The following is the guest editorial for the IEEE Network Special Issue on Middleware Technologies for Future Communication Networks, January/February 2004.
Improvements in hardware and networking technologies over the past two decades have yielded dramatic increases in computer and communication capabilities. Despite these advances, however, the effort and cost required to develop, validate, port, and enhance software for networked applications remains remarkably high. Much of the complexity and cost of building networked applications can be alleviated by the use of highly flexible, efficient, dependable, and secure middleware, which is systems software that resides between the applications and the underlying operating systems and networks and provides reusable services that can be composed, configured, and deployed to create networked applications rapidly and robustly.
Middleware represents the confluence of two key areas of information technology (IT): distributed systems and component-based design and programming. Techniques for developing distributed systems focus on integrating many computing devices to act as a coordinated computational resource. Likewise, techniques for developing component-based systems focus on reducing software complexity by capturing successful patterns and creating reusable component frameworks. Middleware is therefore the field dealing with component-based systems that can be distributed effectively over a myriad of computing devices and communication networks to provide developers of networked applications with the necessary platforms and tools to
COTS middleware platforms have generally expected static connectivity, reliable communication channels, and relatively high bandwidth. Significant challenges remain, however, to design, optimize, and apply middleware for more flexible network environments, such as self-organizing peer-to-peer (P2P) networks, mobile settings, and highly resource-constrained sensor networks. For example, hiding network topologies and other deployment details from networked applications becomes harder (and often undesirable) in wireless sensor networks since applications and middleware often need to adapt according to changes in location, connectivity, bandwidth, and battery power. Concerted R&D efforts are therefore essential to devise new middleware solutions and capabilities that can fulfill the requirements of these emerging network technologies and next-generation applications.
The papers in this special issue of IEEE Network on Middleware Technologies for Future Communication Networks describe the latest results of cutting-edge middleware R&D efforts that focus on the next generation of mobile and fixed networks and services. For instance, the emergence of programmable sensor networks has yielded a new class of applications (such as equipment and process control, environmental monitoring, emergency management, sniper localization, active vibration damping, and smart structures) in which a wide range of coordinated devices and services can be assembled flexibly and rapidly to achieve critical missions. Today's sensor network applications are developed manually in an ad hoc and informal manner, however, which is costly, tedious, and error-prone and often fails to achieve the desired functionality and quality under tight resource and reliability constraints. This special issue therefore contains a pair of papers -- ``Middleware to Support Sensor Network Applications'' by Heinzelman, Murphy, Carvalho, and Perillo and ``Issues in Designing Middleware for Wireless Sensor Networks'' by Yu, Krishnamachari, and Prasanna -- that classify the different types of sensor network applications and then discuss middleware principles, policies, and mechanisms to enhance the next generation of these applications.

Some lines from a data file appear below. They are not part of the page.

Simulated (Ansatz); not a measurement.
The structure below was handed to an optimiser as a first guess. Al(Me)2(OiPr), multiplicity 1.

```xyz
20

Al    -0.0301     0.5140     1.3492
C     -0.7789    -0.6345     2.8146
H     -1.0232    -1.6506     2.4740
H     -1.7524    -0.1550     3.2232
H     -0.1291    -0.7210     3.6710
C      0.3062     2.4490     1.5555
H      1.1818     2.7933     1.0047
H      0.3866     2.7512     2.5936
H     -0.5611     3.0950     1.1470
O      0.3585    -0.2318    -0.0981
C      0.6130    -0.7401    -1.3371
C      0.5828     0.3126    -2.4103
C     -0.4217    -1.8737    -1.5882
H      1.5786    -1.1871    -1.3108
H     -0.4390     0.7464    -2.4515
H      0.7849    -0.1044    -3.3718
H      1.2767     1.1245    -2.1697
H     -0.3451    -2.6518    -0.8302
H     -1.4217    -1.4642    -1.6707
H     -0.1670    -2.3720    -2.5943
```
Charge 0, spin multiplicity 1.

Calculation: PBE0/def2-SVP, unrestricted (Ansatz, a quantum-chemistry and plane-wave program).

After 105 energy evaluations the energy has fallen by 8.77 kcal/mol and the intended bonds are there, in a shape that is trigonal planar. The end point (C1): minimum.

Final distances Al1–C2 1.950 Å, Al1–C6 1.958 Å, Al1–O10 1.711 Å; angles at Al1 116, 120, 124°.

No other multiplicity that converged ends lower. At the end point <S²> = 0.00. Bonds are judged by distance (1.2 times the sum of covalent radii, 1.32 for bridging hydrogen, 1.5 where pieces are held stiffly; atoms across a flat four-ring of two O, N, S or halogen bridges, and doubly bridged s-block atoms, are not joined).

There has also been a substantial growth recently in the development and use of peer-to-peer (P2P) systems, in which all nodes have similar responsibilities and communication is symmetric. Successful P2P applications include content sharing (such as Napster, Gnutella, and Freenet) and large-scale storage systems. Peer-to-peer computing offers several advantages over earlier networked application architectures, including self-organization, availability, automatic load balancing, and scalability. Part of the success of these systems comes from their ability to harness idle storage and network resources, often offered by computers volunteered by their owners to participate in the system. This special issue contains three papers that cover key middleware topics associated with P2P systems. ``Managing Distributed Objects in Peer-to-Peer Systems'' by Kalogeraki and Chen focuses on effectively managing distributed objects in P2P systems to improve their end-to-end QoS. ``A Methodology for the Design of Distributed Search in P2P Middleware'' by Mischke and Stiller presents a survey of search techniques for finding and retrieving networked resources in large-scale P2P systems. ``A Self-Organizing Publish/Subscribe Middleware for Dynamic Peer-to-Peer Networks'' by Junginger and Lee describes group communication mechanisms that are tailored to meet the challenges of decentralized P2P systems.
Middleware generally supports two models for component interaction: (1) a request-response communication model, in which a component invokes a point-to-point operation on another component, and (2) an event-based communication model, in which a component transmits arbitrarily-defined messages, called events, to other components. Event-based middleware is becoming popular for large-scale, heterogeneous distributed systems because it helps to reduce software dependencies and enhance system composability and evolution. The paper ``Composite Event Detection and Generic Middleware Extension'' by Pietzuch, Shand, and Bacon describes extensions to existing event-based middleware, such as the Java Messaging Service (JMS), that enables applications to subscribe to complex patterns of events, thereby reducing bandwidth consumption while maintaining low event notification latency.
The next generation of large-scale networked applications (such as streaming video, Internet telephony, and interactive simulation systems) have increasingly stringent QoS requirements. In today's horizontally integrated and commoditized IT environment, these types of applications are being developed using multiple layers of hardware, operating systems, and middleware components. It has historically been hard to configure such large-scale networked applications that can simultaneously satisfy multiple QoS properties, such as security, timeliness, and reliability. Moreover, in the face of changing requirements and environments, there is a need for a more flexible software infrastructure that can be (re)configured dynamically to react to changing contexts. The paper ``Reflective Middleware for Integrating Network Monitoring with Adaptive Object Messaging'' by Han, Gutierrez-nolasco, and Venkatasubramanian describes how reflective middleware can be developed and used to adaptively configure, monitor, and control networked applications that possess a range of interdependent QoS properties.
As the papers in this special issue of IEEE Network attest, recent advances from the R&D community are enabling middleware to be applied successfully to meet the needs of next-generation networked applications. Although a great deal of hoopla on these topics have appeared the commercial software industry and trade press, it has been surprisingly hard to find solid technical material on the strengths and weaknesses of middleware for these exciting new applications. The papers in this special issue are intended to help replace the hype with solid technical results. We encourage you to get involved with others working on these topics and to contribute your insights and experience in future middleware conferences, journals, and other publication venues.